Happy International Children’s Book Day!

Today is the birthday of Danish writer Hans Christian Andersen, best known for his fairy tales. Today is also celebrated as International Children’s Book Day.

In New Zealand the event is celebrated perhaps most notably by the Storylines Trust, which holds Margaret Mahy Day annually on the Saturday closest to International Children’s Book Day. This time there will also be extra local children’s-literature excitement over the coming week, as the finalists in the New Zealand Post Children’s Book Awards are announced tomorrow.

Cover of the School Journal, July 1916

Cover of the School Journal, July 1916

It’s also worth acknowledging a longstanding New Zealand publication that has given much to the thriving children’s literature scene in New Zealand, as well as to our wider culture. For more than 100 years the School Journal has nurtured this country’s writers and illustrators, many of whom have gone on to become prominent in children’s, and adult’s, literature.

New writers and illustrators have routinely embarked on their careers knowing that this was one publication to which they could always submit their work, even if other avenues were closed to beginners. However, the School Journal was never just a place to get published. It was a unique institution where you could become known and valued as one of a large, vibrant stable of freelance contributors – and where you could form relationships with generous editors who would offer helpful critiques and encouragement for next time, even while gently rejecting your current offering.

The School Journal has been the foundation of the country’s growing and flourishing children’s literature scene: a nursery for emerging writers and artists, but also a familiar and reliable port-of-call for the more seasoned.

Te Ara features work from, or biographies of, numerous New Zealanders for whom the School Journal has been a springboard, including:

There are also hundreds more, including Margaret Mahy herself, who have gone on to contribute immeasurably to the cultural life of this country.

Happy Easter (unless you’re a rabbit)

Chocolate Easter rabbits and eggs in a basket

Chocolate Easter rabbits and eggs in a basket

Last night I noticed that the glow of the almost full moon had been joined by the glow from the large illuminated cross attached to the Mt Victoria radio mast, so there must be a Christian festival approaching soon. Given that the supermarkets are pumping out the smell of spiced buns rather than mince pies and their shelves are bestrewn with glittery glowing eggs, chickens and bunnies, I’m picking it’s Easter.

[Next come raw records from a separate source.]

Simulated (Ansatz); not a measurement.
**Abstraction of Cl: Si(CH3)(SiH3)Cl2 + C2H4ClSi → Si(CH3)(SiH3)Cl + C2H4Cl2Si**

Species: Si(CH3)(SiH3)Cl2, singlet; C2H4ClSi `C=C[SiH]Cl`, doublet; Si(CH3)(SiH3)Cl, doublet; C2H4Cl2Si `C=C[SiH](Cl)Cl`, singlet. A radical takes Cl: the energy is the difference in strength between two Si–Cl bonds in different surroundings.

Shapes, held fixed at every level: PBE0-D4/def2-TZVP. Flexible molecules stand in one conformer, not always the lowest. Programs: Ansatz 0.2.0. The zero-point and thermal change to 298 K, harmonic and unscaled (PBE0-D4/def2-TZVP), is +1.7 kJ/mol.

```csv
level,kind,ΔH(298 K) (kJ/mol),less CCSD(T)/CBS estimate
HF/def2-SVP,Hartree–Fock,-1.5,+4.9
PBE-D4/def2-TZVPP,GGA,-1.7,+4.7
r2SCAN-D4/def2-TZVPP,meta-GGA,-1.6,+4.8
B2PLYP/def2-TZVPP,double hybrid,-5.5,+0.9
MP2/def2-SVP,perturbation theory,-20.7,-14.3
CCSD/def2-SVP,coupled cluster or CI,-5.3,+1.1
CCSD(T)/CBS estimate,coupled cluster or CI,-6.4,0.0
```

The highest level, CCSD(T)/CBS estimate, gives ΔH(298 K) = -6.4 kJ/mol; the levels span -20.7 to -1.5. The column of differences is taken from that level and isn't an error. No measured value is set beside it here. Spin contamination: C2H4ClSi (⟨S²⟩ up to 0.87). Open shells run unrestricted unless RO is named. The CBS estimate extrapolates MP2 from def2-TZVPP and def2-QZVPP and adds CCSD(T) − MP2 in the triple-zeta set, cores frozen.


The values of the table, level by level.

The commemoration of Jesus Christ’s crucifixion and resurrection has been observed in New Zealand since the mid-1800s. In the northern hemisphere, it had been grafted onto pre-Christian traditions of celebrating the arrival of spring (or so I was always told), which doesn’t work so well on this side of the globe. If you’re not a winter lover, then you too might feel that actually what we need is a funereal celebration to get us in the right mood for the cold and dark to come.

However, it’s always a holiday! For most people. And there are the traditional things to eat and do. Mostly eat - hot cross buns and chocolate and more chocolate and even more chocolate. The range of Easter eggs available in the shops has hugely increased over my lifetime, but one that is now missing is New Zealand-made Cadbury crème eggs. I remember when they hit the shops in the 1980s - having a dribbly, gooey, unbelievable sweet filling was so different from either the hollow or marshmallow filled ones that had been standard before that (at least in our house). Apparently (and sadly) Cadburys no longer make them in their Dunedin factory - they stopped in 2009, and the crème eggs you now see are imported from the UK. Not everyone was happy about this, with some people complaining that the British eggs weren’t as good and a couple of Facebook campaigns were started up to try and reverse the decision (without any success so far).

Other egg-related traditions - nothing like a good Easter egg treasure hunt. I remember with great fondness a family friend who probably did the best Easter egg treasure hunts ever. They roamed over acres of land, and one year I remember it involved catching the donkey to get the next clue, or possibly an egg? Thinking back, it must have been a clue, as that donkey would have eaten anything remotely egg-like put in front of it, behind it or on top of it, tinfoil or not.

So hot cross buns, eggs, hens and rabbits. The symbolism of hot cross buns seems straightforward enough, and eggs - resurrection/rebirth/birth - there’s a link there, and from there to chickens - ok the endless question of who came first the chicken or the egg, similarly there’s a logic that I can see, but rabbits?

Rabbits?!?!

According to some, rabbits are the symbolic remnants of a festival held to honour Eostre, a northern goddess whose symbol was the hare (or rabbit). Others have suggested that rabbits are seen as a sign of fertility, (hence the phrase “breeding like rabbits”) and that is why they are associated with spring and therefore Easter. However, I got frightened off looking into this further by the number of intense (and frankly scary) debates out there in webland as to whether Eostre is linked to Easter at all, whether the holiday does or doesn’t have pagan links, where rabbits come into this, and whether it matters at all.

Here in New Zealand one of the more pragmatic ways we’ve dealt with Easter and rabbits is to spend the long weekend shooting them. According to Wednesday’s Otago Daily Times this year more than 400 hunters are expected to spend 24 hours from Friday to Saturday hunting the pests. (As you can see from the entry on rabbits in New Zealand they have been a pest pretty much since they arrived in the country). The hunt has been running since 1991, is organised by the local Lions Club as a fundraiser, and tallies of dead bunnies have ranged from a record 23,949 in 1997 to the low of 3,694 in 2001.

Luckily for small children everywhere, none of those shot so far have turned out to be an oversized white rabbit with a basket of Easter eggs. Happy Easter!